Arc Raiders Players Are Hunting ‘Evil’ Raiders With A Fake Watchlist

The Rise of The Speranza Watchlist

Arc Raiders fans have been trying to solve a very old multiplayer problem: how do you deal with players who seem determined to ruin everyone else’s run? In a game where ambushes, betrayals, and tense extractions are part of the fun, some players have started looking for ways to identify so called evil raiders before they can strike.

At first, the community experimented with simple social tools. Some talked about acting like virtual sheriffs. Others started naming and shaming on Reddit, warning new players about ambushers or backstabbers. But recently a new tool began circulating through raider groups and Discord servers: The Speranza Watchlist.

On the surface, The Speranza Watchlist looks like a powerful database. You type in a player name and it spits out an evil rating, report counts, and a reputation grade that makes it look as if the Arc Raiders community finally has a hard system to track bad behavior.

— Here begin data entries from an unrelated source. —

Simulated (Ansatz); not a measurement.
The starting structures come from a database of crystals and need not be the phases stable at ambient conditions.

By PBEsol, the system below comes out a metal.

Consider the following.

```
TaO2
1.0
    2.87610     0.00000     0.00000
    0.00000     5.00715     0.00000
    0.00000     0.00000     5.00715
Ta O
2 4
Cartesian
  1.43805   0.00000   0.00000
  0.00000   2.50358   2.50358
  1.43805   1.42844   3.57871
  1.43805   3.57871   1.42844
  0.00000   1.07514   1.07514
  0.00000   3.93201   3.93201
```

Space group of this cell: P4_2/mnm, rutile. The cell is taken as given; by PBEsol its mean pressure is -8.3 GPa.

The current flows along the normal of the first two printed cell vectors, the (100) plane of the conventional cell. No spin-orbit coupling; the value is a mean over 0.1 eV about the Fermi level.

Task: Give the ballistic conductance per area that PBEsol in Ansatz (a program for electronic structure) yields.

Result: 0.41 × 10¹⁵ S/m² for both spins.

Players have shared screenshots of wild stats. One account supposedly racked up more than 200 reports even though the player says they have not logged into that character for a week. Another raider found themselves labelled with an A tier evil rating and more than 400 reports, despite having never even encountered that many people in game.

Numbers like that should have been the first clue that something was off.

The Twist: It Is All Fake Data

Despite how convincing it looks at first glance, The Speranza Watchlist is not real in any official or technical sense. It is not connected to Arc Raiders servers, it does not read game data, and it does not track anything you actually do in raids.

If you visit the site directly, you are greeted with a very clear disclaimer before you can use it. The message states that none of the information on the site is actual player data and that everything is entirely fake. The creator describes it as a fan made satire tool meant only for roleplay and entertainment. No real player data is stored, tracked, or displayed and it is not an official tool from Embark Studios.

In short, the watchlist is basically a playful lore generator dressed up as a classified intel terminal. It is meant to help players roleplay, joke around, and build stories about their raider personas. The problem is that a lot of people encountered it through screenshots, Discord links, or word of mouth and never saw the disclaimer. To them it looked like a powerful community database that could actually be used to hunt down griefers.

Once that misunderstanding takes hold, things get messy fast. Instead of being a fun, fictional layer over the game, the watchlist starts being treated like a serious reputation system. Players begin taking its ratings personally and some are already talking about using it to decide who deserves to be shot on sight during raids.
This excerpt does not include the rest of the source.